Unit 4: Graphical Models and Bayesian Networks Flashcards
Major problem with decision trees, SVMs and NNs
How to handle uncertainty and unobserved variables that require probabilistic reasoning.
E.g. how can we deal with any uncertainty in our input variables, or what confidence do we have in the output.
Undirected graphical models
A.k.a. Markov Random Fields (MRFs) or Markov Networks.
They represent the relationships between variables using undirected edges. The independence properties between the variables can be easily read off the graph through simple graph separation (missing edges / arcs).
Directed graphical models
A.k.a. Bayesian network or Belief network (BNs).
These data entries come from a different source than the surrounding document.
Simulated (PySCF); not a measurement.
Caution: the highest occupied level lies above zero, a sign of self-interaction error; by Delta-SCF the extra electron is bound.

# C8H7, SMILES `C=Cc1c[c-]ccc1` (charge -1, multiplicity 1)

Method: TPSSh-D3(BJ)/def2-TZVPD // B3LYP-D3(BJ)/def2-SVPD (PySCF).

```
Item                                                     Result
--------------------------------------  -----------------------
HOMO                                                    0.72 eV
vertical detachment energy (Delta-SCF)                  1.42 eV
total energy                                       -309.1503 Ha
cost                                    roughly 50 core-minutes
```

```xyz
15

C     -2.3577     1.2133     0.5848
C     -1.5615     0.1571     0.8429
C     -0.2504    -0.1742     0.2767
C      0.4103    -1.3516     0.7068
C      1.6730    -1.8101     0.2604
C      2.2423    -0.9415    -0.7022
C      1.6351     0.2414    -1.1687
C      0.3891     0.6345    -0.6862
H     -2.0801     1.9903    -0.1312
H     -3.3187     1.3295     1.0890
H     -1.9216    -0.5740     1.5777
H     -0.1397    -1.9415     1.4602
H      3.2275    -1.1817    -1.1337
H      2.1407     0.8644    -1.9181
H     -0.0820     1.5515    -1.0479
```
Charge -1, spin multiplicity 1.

They are directed acyclic graphs (DAGs).
They consists of a set of nodes, together with a set of directed edges.
Each directed edge is a link from one node to another with the direction being important.
The edges must not form any loops.
Moralisation
A bayesian network can be converted into an MRF by connecting all the parents of a common child with edges and dropping the directions on the edges.
Maximum a posteriori query
(MAP query)
“What is the most likely explanation for some evidence?”
I.e. what is the value of the node X that maximises the probability that we would have seen this evidence.
“What value of x maximises P(x | e)?”
Bayesian networks
(a.k.a. Belief networks)
Provide a graphical representation of a domain that provides an intuitive way to model conditional independence dependencies and handle uncertainties.
Providing a compact specification of full joint probability distributions.
3 Components of Bayesian networks
- A finite set of variables.
- A set of directed edges between the nodes, that form an acyclic graph.
- A conditional probability distribution associated with each node P(Xᵢ | Parents( Xᵢ )). This is typically represented in a conditional probability table (CPT) indexed by values of the parent variables.
An uninstantiated node in a Bayesian Network
A node whose value is unknown.
Conditional independence
A and B are conditionally independent given C
if and only if
P( A⋂B | C ) = P(A|C) . P(B|C)
Denoted
( A ⟂ B ) | C
D-separation
Provides that:
If two variables, A & B, are d-separated given some evidence e, they are conditionally independent given the evidence.
P(A | B, e) = p(A | e)
Chain rule
The joint probability distribution is the product of all the individual probability distributions that are stored in the nodes of the graph.
P( X₁, …, Xₙ ) = ᴨ P( Xᵢ | Parents(Xᵢ) )
Parents of node Xᵢ
The nodes that have edges into Xᵢ.
Hybrid networks
Networks that contain both discrete and continuous variables.
Clique
A clique of a graph is a subset of nodes of the graph such that every two distinct vertices in the clique are adjacent.
Graph separation in an undirected graph
XA is conditional independant of XC given XB if there is no path from a ∈ A to c ∈ C after removing all variables in B.